More than half the world's population uses web search engines, resulting in over half a billion queries every single day. For many people, web search engines such as Baidu, Bing, Google, and Yandex are among the first resources they go to when a question arises. Moreover, for many search engines have become the most trusted route to information, more so even than traditional media such as newspapers, news websites or news channels on television. What web search engines present people with greatly influences what they believe to be true and consequently it influences their thoughts, opinions, decisions, and the actions they take. With this in mind two things are important, from an information retrieval research perspective. First, it is important to understand how well search engines (rankers) perform and secondly this knowledge should be used to improve them. This thesis is about these two topics: evaluation of search engines and learning search engines.

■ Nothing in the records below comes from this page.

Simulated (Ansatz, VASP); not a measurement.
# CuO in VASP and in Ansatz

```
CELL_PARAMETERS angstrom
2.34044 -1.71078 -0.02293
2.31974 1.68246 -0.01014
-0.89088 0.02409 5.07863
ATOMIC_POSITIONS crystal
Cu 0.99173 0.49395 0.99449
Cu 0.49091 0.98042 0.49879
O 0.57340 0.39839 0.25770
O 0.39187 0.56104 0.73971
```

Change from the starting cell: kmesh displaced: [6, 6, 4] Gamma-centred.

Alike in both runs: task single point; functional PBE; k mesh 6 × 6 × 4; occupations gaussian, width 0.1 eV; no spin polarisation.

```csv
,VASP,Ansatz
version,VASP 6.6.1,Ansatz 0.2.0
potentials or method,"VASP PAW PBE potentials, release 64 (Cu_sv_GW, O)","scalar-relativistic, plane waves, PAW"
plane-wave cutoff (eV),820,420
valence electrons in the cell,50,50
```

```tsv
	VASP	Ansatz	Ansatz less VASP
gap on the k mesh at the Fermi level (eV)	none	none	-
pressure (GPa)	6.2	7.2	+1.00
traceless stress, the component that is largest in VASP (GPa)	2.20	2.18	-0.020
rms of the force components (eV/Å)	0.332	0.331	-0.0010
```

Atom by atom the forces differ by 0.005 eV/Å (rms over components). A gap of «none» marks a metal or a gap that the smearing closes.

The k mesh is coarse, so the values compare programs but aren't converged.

In the first part of this thesis we investigate how user interactions with search engines can be used to evaluate search engines. In particular, we introduce a new online evaluation paradigm called multileaving that extends upon interleaving. With multileaving, many rankers can be compared at once by combining document lists from these rankers into a single result list and attributing user interactions with this list to the rankers. Then we investigate the relation between A/B testing and interleaved comparison methods. Both studies lead to much higher sensitivity of the evaluation methods, meaning that fewer user interactions are required to arrive at reliable conclusions. This has the important implication that fewer users need to be exposed to the results from possibly inferior search engines.
In the second part of this thesis we turn to online learning to rank. We learn from the evaluation methods introduced and extended upon in the first part. We learn the parameters of base rankers based on user interactions. Then we use the multileaving methods as feedback in our learning method, leading to much faster convergence than existing methods. Again, the important implication is that fewer users need to be exposed to possibly inferior search engines as they adapt more quickly to changes in user preferences. The last part of this thesis is of a different nature than the earlier two parts. As opposed to the earlier chapters, we no longer study algorithms. Progress in information retrieval research has always been driven by a combination of algorithms, shared resources, and evaluation.
In the last part we focus on the latter two. We introduce a new shared resource and a new evaluation paradigm. Firstly, we propose Lerot. Lerot is an online evaluation framework that allows us to simulate users interacting with a search engine. Our implementation has been released as open source software and is currently being used by researchers around the world. Secondly we introduce OpenSearch, a new evaluation paradigm involving real users of real search engines. We describe an implementation of this paradigm that has already been widely adopted by the research community through challenges at CLEF and TREC.